In Praise of Remakes

Star Trek (2009)

Since tomorrow will see the opening of the much-ballyhooed remake of Star Trek, we’re probably going to be hearing a lot of bellyaching this weekend about how They Don’t Make Anything Original Anymore, Hollywood Is Out of Ideas, etc. etc. etc. So I thought I’d take a moment to offer a contrary opinion.

The short version: remakes aren’t bad. They’re good, and the world would be a more interesting place if we had more of them, not less.

The key to understanding why is this — don’t think about the movies. Think about the theater. Not the movie theater, but the art of live performance on stage.

Plays have been being “remade” for pretty much all of human history. Shakespeare’s works have been mounted on stages around the world for hundreds of years; the works of Euripides, for thousands. In most of these cases the texts are unchanged from the original productions, or at least they are as close to those originals as time and translation will allow.

So where is the howl of protest about how the stage is out of ideas?

It doesn’t exist, for a simple reason — new productions of old texts actually add something to our understanding of those texts. A new director and new actors can take old words — even words that millions know by heart — and put an entirely new spin on them. And by doing so, they can force us to re-examine what we think about the play, and indeed about the world at large.
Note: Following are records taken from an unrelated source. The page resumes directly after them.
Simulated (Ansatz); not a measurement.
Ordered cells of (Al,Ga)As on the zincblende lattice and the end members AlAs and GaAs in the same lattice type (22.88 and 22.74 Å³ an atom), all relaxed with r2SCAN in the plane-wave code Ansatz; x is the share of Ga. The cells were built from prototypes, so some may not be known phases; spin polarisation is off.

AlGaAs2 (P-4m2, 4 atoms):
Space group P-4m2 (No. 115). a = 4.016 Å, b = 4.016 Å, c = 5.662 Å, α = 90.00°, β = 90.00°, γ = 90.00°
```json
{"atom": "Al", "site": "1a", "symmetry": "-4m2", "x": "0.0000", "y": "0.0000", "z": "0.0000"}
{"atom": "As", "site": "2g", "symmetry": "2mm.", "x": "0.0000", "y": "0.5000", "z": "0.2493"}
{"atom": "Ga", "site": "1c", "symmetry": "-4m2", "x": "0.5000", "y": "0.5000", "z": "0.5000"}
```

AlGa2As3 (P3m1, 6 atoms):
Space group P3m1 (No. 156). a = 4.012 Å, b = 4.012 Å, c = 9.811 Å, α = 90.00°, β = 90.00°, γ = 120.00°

To see what I mean, one can turn to the early career of Orson Welles. He’s best remembered today for his monumental films like Citizen Kane and The Magnificent Ambersons, but before he went to Hollywood he earned his early fame on the New York stage of the 1930s, mounting visionary productions of Shakespeare classics that took the well-known plays and turned them into commentaries on contemporary social issues: a 1936 Macbeth showing the absurdity of segregation by offering an all-black cast before a backdrop of Haitian voodoo; Julius Caesar reimagined in 1937 as a warning about the rise of fascism, the noble Romans clad in Mussolini-style military uniforms.

Orson Welles' Julius Caesar

One could have asked Welles why he didn’t instead busy himself writing new original scripts rather than re-imagining Shakespeare; but that would have been missing the point. Welles’ productions took on additional power because they were remakes. The politics of the Roman Republic were matters of life and death to the men who took part in them; today, though, they’re matters of academic interest. By picking them up and placing them in a modern context, though, Welles accomplished two things: first, he made them real to contemporary audiences by plundering the symbology of 1930s international politics, which by 1937 were clearly building to something ominous; and second, he showed how Shakespeare’s points about power and ambition are just as true in the modern world as they were in Elizabethan England.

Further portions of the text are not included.